This page provides instructions on the use of the Beam Calculator.

Reference and Validation

Reference: A general description of the theory and the methodology used can be found here.

Validation: This tool has been validated against the known solutions to numerous example problems. Documentation of the validation can be found here.


Several categories of input are required, each of which corresponds to a tab on the Inputs page:

  • Structure (defining the geometry and material)
  • Forces
  • Distributed Forces
  • Constraints

An example of a beam model with fully defined structure, forces, and constraints is shown below:

Beam Model


In the Structure tab, you define the geometry (length and cross section) and the material of the beam. In the example below, the beam is specified as 10 inches long with a circular 1 inch diameter cross section. The material is specified as Aluminum 6061, T6.

It should be noted that the materials and cross sections are managed on separate sections of the site. If the desired materials and cross sections do not exist in the drop-down lists, they can be added in those sections. The blue "New" buttons next to the material and cross section drop-down lists provide links to the appropriate sections.



The Forces tab allows you to apply concentrated (point) forces and moments to the beam. A force is specified by a location as well as values for applied FX (axial force), FY (transverse force), and M (moment). The location is specified with respect to the left side of the beam.

In the example below, an applied force is specified with an FX component of 250 lbf and an FY component of 1000 lbf (highlighted in red). No moment is specified.


Distributed Forces

The Distributed Forces tab allows you to apply distributed forces to the beam. A distributed force is specified with a location and a force value at the start and end points. The locations are specified with respect to the left side of the beam. The distributed force values must have units of [force/length] (e.g. "lbf/in", "N/m", etc.).

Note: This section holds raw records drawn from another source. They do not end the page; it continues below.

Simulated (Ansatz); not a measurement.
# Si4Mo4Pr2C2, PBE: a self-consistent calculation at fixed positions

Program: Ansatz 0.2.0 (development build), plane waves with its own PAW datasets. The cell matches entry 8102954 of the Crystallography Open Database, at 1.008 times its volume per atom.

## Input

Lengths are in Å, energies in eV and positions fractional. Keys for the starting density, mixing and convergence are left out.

In the example below, an uniform distributed force of 1000 lbf/in is specified starting at the left side of the beam and ending 5 inches along the length of the beam (highlighted in red).

Distributed Forces


The Constraints tab allows you to apply constraints to the beam. A constraint is specified with a location as well as fixed/free conditions for translation in X (TX), translation in Y (TY), and rotation (R). Each applied constraint is indicated in the model plot via text with the fixed degrees of freedom specified.

Common boundary conditions can be applied by specifying different combinations of constraints, as seen in the table below. The text that would be displayed on the model plot for each of these constraints is also provided in the table for reference.

Boundary ConditionTXTYRDisplay Text
FixedFixedFixedFixedX Y R
PinnedFixedFixedFreeX Y
Guided in XFreeFixedFixedY R
Guided in YFixedFreeFixedX R
Roller in XFreeFixedFreeY
Roller in YFixedFreeFreeX

In the example below, a fixed constraint is specified at the left side of the beam. The constraint is highlighted in red.


Viewing Results

There are a number of different results that are given as an output. These results include:

  • Results Overview
  • Shear-Moment Diagram
  • Stress Plots
  • Deflection Plots
  • Result Tables

Results Overview

In the Results Overview section, the Free Body Diagram (FBD) is given that shows the applied forces and the reaction forces on the beam. The deformed mesh is also given that shows the node displacements on an exaggerated scale. The scale for the deformed mesh is automatically chosen for optimal viewing.

Free Body Diagram (FBD)
Deformed Mesh

Shear-Moment Diagrams

The shear and moment diagrams for the current example are shown below. The standard sign conventions for shear-moment diagrams are followed:

  • Shear: Positive shear causes clockwise rotation of the beam, negative shear causes counter-clockwise rotation.
  • Moment: Positive moment will compress the top of the beam and elongate the bottom of the beam (i.e. make the beam 'smile').
Shear-Moment Diagram

Stress Plots

The stress plots for the current example are shown below.

Stress Plots

The stresses are calculated based on the equations in the following table:

Axial Stress Shear Stress Bending Stress Von Mises Stress
$$ \sigma_{ax} = {F_{ax} \over A} $$ $$ \tau_{sh} = {F_{sh} \over A} $$ $$ \sigma_{b} = {Mc \over I} $$ $$ \sigma_{vm} = \sqrt{ (\sigma_{ax} + \sigma_{b})^2 + 3\tau_{sh}^2 } $$

Deflection Plots

The deflection plots for the current example are shown below. The sign convention for deflections is:

  • X: Positive to right, negative to left
  • Y: Positive up, negative down
  • Rotation: Right hand rule (positive counterclockwise, negative clockwise)
Deflection Plots

Result Tables

The beam analysis is solved as a finite element model. The plot below shows the mesh with the element numbers labeled:


The nodal result table for this example is shown below. This table shows the node numbers along with any associated point numbers (a node is created for every point in the model). The applied forces and constraints are shown on each node, where applicable, as well as the displacements and external reactions on each node. Note that external reactions will only be non-zero where constraints are applied.

Node Results Table

The elemental result tables for this example are shown below. Every element consists of two nodes; these nodes are referred to as "Node 1" and "Node 2" in the result tables. For example, in the first row of the table below it can be seen that Element 1 contains Node 1 and Node 4 in the mesh. For Element 1, "Node 1" refers to Node 1 and "Node 2" refers to Node 4.

In the first of the elemental result tables, the axial force, shear force, and bending moments are given for each node of each element. The average elemental forces are also given, which are simply the average of the nodal forces.

In the second of the elemental result tables, the axial, shear, bending, and von Mises stresses are given for each node of each element. The average elemental stresses are also given, which are simply the average of the nodal stresses.

Element Results Table